The Lord is the everlasting God, the Creator of the ends of the earth.
He does not faint or grow weary.
His understanding is unsearchable.
He gives power to the faint, and to him who has no might he increases strength.
Even youths shall faint and be weary, and young men shall fall exhausted.
But they who wait for the Lord shall renew their strength.
They shall mount up with wings like eagles.
They shall run and not be weary.
They shall walk and not faint.
This is the word of the Lord.
Hear the word of the Lord recorded for us in 1 Peter 2 verses 11 -20.

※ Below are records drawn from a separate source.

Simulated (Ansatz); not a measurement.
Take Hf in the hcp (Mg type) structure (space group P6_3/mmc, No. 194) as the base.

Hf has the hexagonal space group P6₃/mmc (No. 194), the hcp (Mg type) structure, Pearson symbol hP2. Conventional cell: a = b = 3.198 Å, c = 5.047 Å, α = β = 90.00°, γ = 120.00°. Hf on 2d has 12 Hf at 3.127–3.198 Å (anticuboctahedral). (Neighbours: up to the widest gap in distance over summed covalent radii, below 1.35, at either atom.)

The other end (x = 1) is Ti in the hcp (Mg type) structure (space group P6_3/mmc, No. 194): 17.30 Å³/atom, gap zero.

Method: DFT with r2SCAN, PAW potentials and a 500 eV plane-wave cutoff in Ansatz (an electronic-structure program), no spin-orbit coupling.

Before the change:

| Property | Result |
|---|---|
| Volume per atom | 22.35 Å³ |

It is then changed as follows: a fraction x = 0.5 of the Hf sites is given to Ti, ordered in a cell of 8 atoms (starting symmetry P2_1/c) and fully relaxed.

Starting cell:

Beloved, I urge you, as sojourners and exiles, to abstain from the passions of the
flesh, which wage war against your soul.
Keep your conduct among the Gentiles honorable, so that when they speak against you as evildoers,
they may see your good deeds and glorify God on the day of visitation.
Be subject, for the Lord's sake, to every human institution, whether it be to the emperor
as supreme, or to governors as sent by him to punish those who do evil and to praise
those who do good.
For this is the will of God, that by doing good you should put to silence the ignorance of foolish
people.
Live as people who are free, not using your freedom as a cover -up for evil, but
living as servants of God.
Honor everyone.
Love the brotherhood.
Fear God.
Honor the emperor.
Servants, be subject to your masters with all respect, not only to the good and gentle,
but also to the unjust.
For this is a gracious thing, when, mindful of God, one endures sorrows while
suffering unjustly.
For what credit is it if, when you sin and are beaten for it, you endure?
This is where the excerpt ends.